What did you do to create inclusive practice and how did you do it?
In 2021, York St John University (YSJU) and Mind the Gap (MTG) collaborated to validate a Certiﬁcate in Higher Education (Cert HE) in the Performing Arts for learning disabled and autistic adults. One of the challenges we faced in this process was around assessment. We needed to be able to demonstrate that assessment processes were rigorous and benchmarked against national standards and, at the same time, to produce a process that was accessible to students and avoided a deficit model of education. For these reasons, it was important for us to work with current and previous students at the MTG Academy to explore how they perceived assessment and feedback, and to engage them in the co-design of a new inclusive practice. We therefore held focus groups with three current MTG Academy students as well as three learning disabled artists who had completed previous training programmes at MTG. The result was an approach to feedback that avoided cliff-edge assessments and instead focused on the development of a ‘living portfolio’ of work, and that utilised a bespoke assessment matrix and 3-point grading criteria (improving, achieving, excelling), all of which was based upon language used by the students within the focus group.
Why did you implement your example of inclusive practice?
Founded in 1988, Mind the Gap is England’s largest learning disability performance and live art company. Since the 1990s, they have been aware of the absence within mainstream education of any existing in-depth performing arts training schemes that could accommodate the needs of learning-disabled students. MTG stepped into this gap, and over the past 20+ years have provided a variety of bespoke training opportunities designed to give learning disabled performing artists the skills to work professionally. Until now, however, none of these programmes have been validated as formal education qualifications.
York St John have worked collaboratively with MTG for several years, including on student placements, research and funded projects. Between 2019 and 2021, we worked together to first scope out and then validate what is the first Certificate in Higher Education in performing arts for learning disabled adults in the UK. Through this unique partnership, we have been able to challenge some of the presumptions about who education is for and who can access higher learning. We argue that, by establishing inclusive arts education, recognised at degree-level, we can begin the process of enabling greater future representation of learning-disabled actors and practitioners in the performing arts sector as a whole.
What was the impact of your case study?
The primary impact of our project was the successful validation of the Cert HE, the first of its kind within the UK. With the first intake of students onto the 3-year part-time programme in 2021, it is still too soon to assess the impact on student outcomes and destinations. However, internally within York St John, the process has impacted upon University processes and procedures, successfully negotiating alternative models for assessment. We published an extended, co-authored reflection on this in Research in Drama Education, titled ‘Improving, achieving, excelling: developing inclusive assessment processes for a degree-level learning disability arts programme’ (Reason & Ward, 2021). Petronilla Whitfield references the validation process and approach to inclusive assessment in her book, ‘Inclusivity and Equality in Performance Training: Teaching and Learning for Neuro and Physical Diversity’ (Whitfield, 2021).

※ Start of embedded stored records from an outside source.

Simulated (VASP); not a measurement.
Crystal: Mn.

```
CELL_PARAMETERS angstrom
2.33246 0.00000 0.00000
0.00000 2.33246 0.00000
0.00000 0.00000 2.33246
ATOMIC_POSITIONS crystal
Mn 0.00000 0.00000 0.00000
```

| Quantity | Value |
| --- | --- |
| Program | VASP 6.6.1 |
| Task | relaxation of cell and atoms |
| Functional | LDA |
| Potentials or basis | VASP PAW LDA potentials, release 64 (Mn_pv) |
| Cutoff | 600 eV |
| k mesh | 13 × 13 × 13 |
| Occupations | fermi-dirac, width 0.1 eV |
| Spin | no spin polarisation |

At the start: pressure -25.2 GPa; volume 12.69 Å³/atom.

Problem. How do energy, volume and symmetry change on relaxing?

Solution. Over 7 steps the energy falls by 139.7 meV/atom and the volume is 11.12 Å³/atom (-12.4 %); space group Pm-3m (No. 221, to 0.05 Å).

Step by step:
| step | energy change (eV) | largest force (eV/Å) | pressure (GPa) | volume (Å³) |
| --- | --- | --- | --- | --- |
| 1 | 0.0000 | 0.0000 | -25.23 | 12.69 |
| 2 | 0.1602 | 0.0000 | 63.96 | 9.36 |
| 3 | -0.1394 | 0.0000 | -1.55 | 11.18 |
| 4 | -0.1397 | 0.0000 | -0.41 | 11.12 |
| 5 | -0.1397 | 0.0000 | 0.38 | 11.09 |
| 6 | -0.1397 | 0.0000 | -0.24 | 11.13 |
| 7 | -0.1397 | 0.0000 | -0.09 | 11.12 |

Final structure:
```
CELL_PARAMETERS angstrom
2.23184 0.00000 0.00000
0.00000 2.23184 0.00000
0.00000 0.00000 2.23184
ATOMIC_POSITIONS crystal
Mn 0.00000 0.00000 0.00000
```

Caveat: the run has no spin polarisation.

Reason, M and Ward, C (2021): Improving, achieving, excelling: developing inclusive assessment processes for a degree-level learning disability arts programme, Research in Drama Education: The Journal of Applied Theatre and Performance, DOI: 10.1080/13569783.2021.1997581
Whitfield, P. (2021). Inclusivity and Equality in Performance Training: Teaching and Learning for Neuro and Physical Diversity. Routledge: London
What were the lessons learned?
One factor that perpetuates academic ableism is the exclusion of disabled people from the processes of assessment design. In a 2006 report for the Higher Education Funding Council for England (Waterfield and West) emphasise the importance of assessment being a partnership between staff and students, flagging the requirement to involve disabled students in the development and implementation of assessment policies and practices. For this case study, our approach to assessment was developed in co-production between staff and students at Mind the Gap and, as a result, we have been able to witness high levels of satisfaction with and understanding of assessment and feedback processes.
Waterﬁeld, J., and B. West. 2006. Inclusive Assessment in Higher Education: A Resource for Change University of Plymouth: Plymouth.